8. Richard Littlejohn
The veteran Daily Mail columnist, now phoning it in to such an extent that his byline photo should be taken in a call box, has delivered a trademark piece speculating on what might happen if the Coalition of Chaos takes power.
‘Woe betide anyone who gets between Diane Abbott and the Buck House buffet table,’ joked the famously svelte Littlecock, casually hurling boulders around his conservatory, before delivering a lazy laundry list (‘Hezbollah is invited to open an embassy in London… Corbyn unveils a statue of Martin McGuinness in Parliament Square, replacing Winston Churchill… Cars will be banned and motorways would be turned into cycle lanes’) which practically screamed ‘will this do?’
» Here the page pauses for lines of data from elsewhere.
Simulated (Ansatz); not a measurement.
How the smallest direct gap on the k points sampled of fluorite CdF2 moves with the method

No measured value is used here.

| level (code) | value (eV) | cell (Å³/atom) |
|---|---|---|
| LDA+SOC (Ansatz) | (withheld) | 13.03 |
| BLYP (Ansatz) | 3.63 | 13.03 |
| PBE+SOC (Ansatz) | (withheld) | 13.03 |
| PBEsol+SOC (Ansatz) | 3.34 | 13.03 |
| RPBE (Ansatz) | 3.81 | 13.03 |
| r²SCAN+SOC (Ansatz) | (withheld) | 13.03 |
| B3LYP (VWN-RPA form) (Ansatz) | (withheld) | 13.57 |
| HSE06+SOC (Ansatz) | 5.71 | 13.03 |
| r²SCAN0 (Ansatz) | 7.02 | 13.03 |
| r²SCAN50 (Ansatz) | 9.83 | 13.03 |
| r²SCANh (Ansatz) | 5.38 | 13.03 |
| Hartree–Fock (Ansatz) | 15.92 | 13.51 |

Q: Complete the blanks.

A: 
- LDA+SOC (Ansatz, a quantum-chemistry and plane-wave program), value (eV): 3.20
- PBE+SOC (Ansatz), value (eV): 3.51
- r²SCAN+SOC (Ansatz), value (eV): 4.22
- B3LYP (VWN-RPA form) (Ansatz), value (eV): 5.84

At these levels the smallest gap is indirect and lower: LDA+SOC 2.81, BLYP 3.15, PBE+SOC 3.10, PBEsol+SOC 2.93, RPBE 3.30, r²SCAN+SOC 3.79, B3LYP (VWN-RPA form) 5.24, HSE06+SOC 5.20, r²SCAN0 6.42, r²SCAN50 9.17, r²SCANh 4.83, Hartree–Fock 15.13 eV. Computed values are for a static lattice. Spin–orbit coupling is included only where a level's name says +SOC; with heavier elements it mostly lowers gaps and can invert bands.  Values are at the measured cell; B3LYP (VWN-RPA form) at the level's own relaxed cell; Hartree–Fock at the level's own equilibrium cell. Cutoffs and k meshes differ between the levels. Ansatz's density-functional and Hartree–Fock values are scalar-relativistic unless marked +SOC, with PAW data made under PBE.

However much of what Richard thinks is a nightmare actually sounds quite reasonable to many ears (‘Trident will be scrapped… forget about an expansion of grammar schools… the railways will be renationalised’) and with Labour currently struggling to get their own manifesto finished before mid-May, perhaps they could get Dick to flesh it out with a bit of ‘Hard Brexit? You couldn’t make it up!’
7. Capitals Alan
This anonymous Brexiteer responded to news of Gina Miller’s campaign to unseat pro-Article 50 MPs by firing off the VERY ANGRY and ODDLY PUNCTUATED email reproduced here. Alas, he did so to the wrong Gina Miller, who happens to be VP of media for American ‘soccer’ team FC Dallas and as such has already fulfilled Capitals Alan’s request for her to leave the UK by dint of never having lived here in the first place. As CapitAL would no doubt say, GOD IT,S CONFUSING WHEN F—–G PEOPLE HAVE THE SAME NAME.
6. Kate Hoey
‘Nasty and confrontational,’ was the Vauxhall MP’s verdict on the Lib Dem poster showing her face morphing into that of Nigel Farage. For the record, that’s far more condemnatory than anything she’s ever said about the Breaking Point poster launched by her mate Nigel, despite several attempts from the local party to get her to do so.
5. Maria Miller
‘They may take our lives, but they’ll never take our freedom’ is pretty decent as a rallying cry. But does it really compare to the one on Maria ‘Mortgage Mishap’ Miller’s leaflet, spotted in Basingstoke: ‘How can you help us improve area name?’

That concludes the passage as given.